Note that, by Lemma 4.2, to keep the iterate (x f,s f) feasible, the following condition must be satisfied:

$$\begin{aligned} w(v)<\sqrt{\frac{1-\theta}{2}}. \end{aligned}$$

It follows from (27) that the above inequality certainly holds if

$$\begin{aligned} \frac{1}{2} \biggl(\sqrt{1+2\kappa}\frac{\theta\sqrt{n}+\sigma}{\sqrt{1-\sigma}}+\frac{(1+\sqrt{2(1+2\kappa)})\sqrt{2}(1+4\kappa)(3+\sigma)n\theta}{ \sqrt{1-\sigma}} \biggr)<\sqrt{\frac{1-\theta}{2}}. \end{aligned}$$

Using \(\theta=\frac{1}{20 n(1+2\kappa)^{2}}\) and \(\tau=\frac{1}{6({1+2\kappa})}\), an upper bound for the left-hand side of inequality is 0.4148, while a lower bound for the right-hand side of inequality is 0.6892. In this case, we conclude that the iterates (x f,s f) are strictly feasible.

4.5 Iteration Bound

Let \(\sigma(x^{f}, s^{f}; \mu^{+})\leq\frac{1}{3(1+2\kappa)}\), which is in agreement with Corollary 2.1. Starting at (x f,s f), we perform centering steps in order to get iterates (x +,s +) that satisfy δ(x +,s +,μ +)≤τ. We can estimate the required number of centering steps by using Corollary 2.1. Hence, after k centering steps we will have the iterate (x +,s +) that is still feasible for \((\mathrm{P}_{\nu^{+}})\) and satisfies

$$\begin{aligned} \delta\bigl(x^+, s^+; \mu^+\bigr) :=&\delta\bigl(v^k\bigr)\leq \bigl(\sqrt{1+2\kappa}\delta\bigl(v^{k-1}\bigr) \bigr)^2 \\ \leq& \bigl(\sqrt{1+2\kappa} \bigl[ \bigl(\sqrt{1+2\kappa} \delta \bigl(v^{k-2}\bigr) \bigr)^2 \bigr] \bigr)^2 \\ \vdots& \\ \leq& (\sqrt{1+2\kappa} )^{2+2^2+2^3+\cdots+2^k}\delta\bigl(v^f \bigr)^{2^k}= (\sqrt{1+2\kappa} )^{2^{k+1}-2}\delta \bigl(v^f\bigr)^{2^k} \\ =&\frac{1}{ (\sqrt{1+2\kappa} )^2} \bigl((1+2\kappa)\delta\bigl(v^f\bigr) \bigr)^{2^k} \leq \bigl((1+2\kappa)\delta\bigl(v^f\bigr) \bigr)^{2^k}\leq \biggl(\frac{1}{3} \biggr)^{2^k}. \end{aligned}$$

Hence δ(x +,s +;μ +)≤τ will hold if k satisfies \((\frac{1}{3} )^{2^{k}}\leq\tau\). This implies that at most

$$\begin{aligned} \biggl\lceil \log_2 \biggl(\frac{\log_2\frac{1}{\tau}}{\log_23} \biggr) \biggr\rceil \end{aligned}$$
(28)

centering steps are needed. Substituting the value of \(\tau=\frac{1}{6(1+2\kappa)}\) in (28) gives that in the algorithm at most \(\log_{2} (\frac{\log_{2}6(1+2\kappa)}{\log_{2}3} )\) centering steps are need.

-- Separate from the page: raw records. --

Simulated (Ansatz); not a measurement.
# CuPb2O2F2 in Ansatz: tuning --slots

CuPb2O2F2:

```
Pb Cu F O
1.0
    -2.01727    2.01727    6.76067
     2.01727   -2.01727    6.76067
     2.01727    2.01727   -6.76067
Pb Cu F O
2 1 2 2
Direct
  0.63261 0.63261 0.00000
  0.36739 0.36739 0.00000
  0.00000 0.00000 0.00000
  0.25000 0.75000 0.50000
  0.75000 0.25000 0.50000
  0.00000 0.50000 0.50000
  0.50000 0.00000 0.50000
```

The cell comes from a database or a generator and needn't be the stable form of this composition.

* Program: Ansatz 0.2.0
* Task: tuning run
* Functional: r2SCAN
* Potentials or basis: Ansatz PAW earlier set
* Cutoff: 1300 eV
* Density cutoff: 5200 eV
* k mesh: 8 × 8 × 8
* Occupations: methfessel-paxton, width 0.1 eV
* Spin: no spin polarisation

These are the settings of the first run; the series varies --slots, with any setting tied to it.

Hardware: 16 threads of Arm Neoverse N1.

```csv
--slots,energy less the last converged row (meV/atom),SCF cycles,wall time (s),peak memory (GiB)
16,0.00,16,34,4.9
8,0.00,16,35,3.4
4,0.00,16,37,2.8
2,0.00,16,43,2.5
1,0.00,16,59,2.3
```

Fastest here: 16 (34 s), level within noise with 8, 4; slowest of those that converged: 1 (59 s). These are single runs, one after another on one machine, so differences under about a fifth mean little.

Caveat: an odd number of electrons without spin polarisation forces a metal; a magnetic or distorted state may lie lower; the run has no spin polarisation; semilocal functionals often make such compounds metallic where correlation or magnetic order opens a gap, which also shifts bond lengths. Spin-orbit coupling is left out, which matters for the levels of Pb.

In each main iteration, both the value of x T s and the norm of the residual vector are reduced by the factor of 1−θ. Hence, the total number of main iterations is bounded above by

$$\begin{aligned} \frac{1}{\theta}\log\frac{\max\{(x^0)^Ts^0, \|r_q^0\|\}}{\epsilon}. \end{aligned}$$

Since \(\theta=\frac{1}{20 n(1+2\kappa)^{2}}\), the total number of inner iterations is bounded above by

$$\begin{aligned} 20 n(1+2\kappa)^2\log_2 \biggl(\frac{\log_26(1+2\kappa)}{\log_23} \biggr) \log\frac{\max\{(x^0)^Ts^0, \|r_q^0\|\}}{\epsilon}. \end{aligned}$$

In the following, we state our main result without further proof.

Theorem 4.1

If (P) has an optimal solution (x ,s ) such that

$$\begin{aligned} \|x^*\|\leq\rho_p,\quad\quad\|s^*\|\leq\rho_d, \end{aligned}$$

then after at most

$$\begin{aligned} 20 n(1+2\kappa)^2\log_2 \biggl(\frac{\log_26(1+2\kappa)}{\log_23} \biggr)\log\frac{\max\{(x^0)^Ts^0, \|r_q^0\|\}}{\epsilon}, \end{aligned}$$

inner iterations, the algorithm finds an ϵ-optimal solution of (P).

5 Conclusions

Based on a proximity measure, we generalize the full-Newton step infeasible interior point method for linear optimization of Roos [18] to horizontal linear complementarity problems. Underlined method has many good properties. First, it uses full steps, so there is no need to calculate the step length. Second, the iterates always lie in the quadratic convergence neighborhood with respect to some perturbed problems. Third, during the solution process, both feasibility and optimality are improved at the same rate. Finally, the iteration bound coincides with the currently best-known iteration bound for infeasible interior-point methods. An interesting topic for further research may be the development of the analysis to the linear complementarity problems over symmetric cones.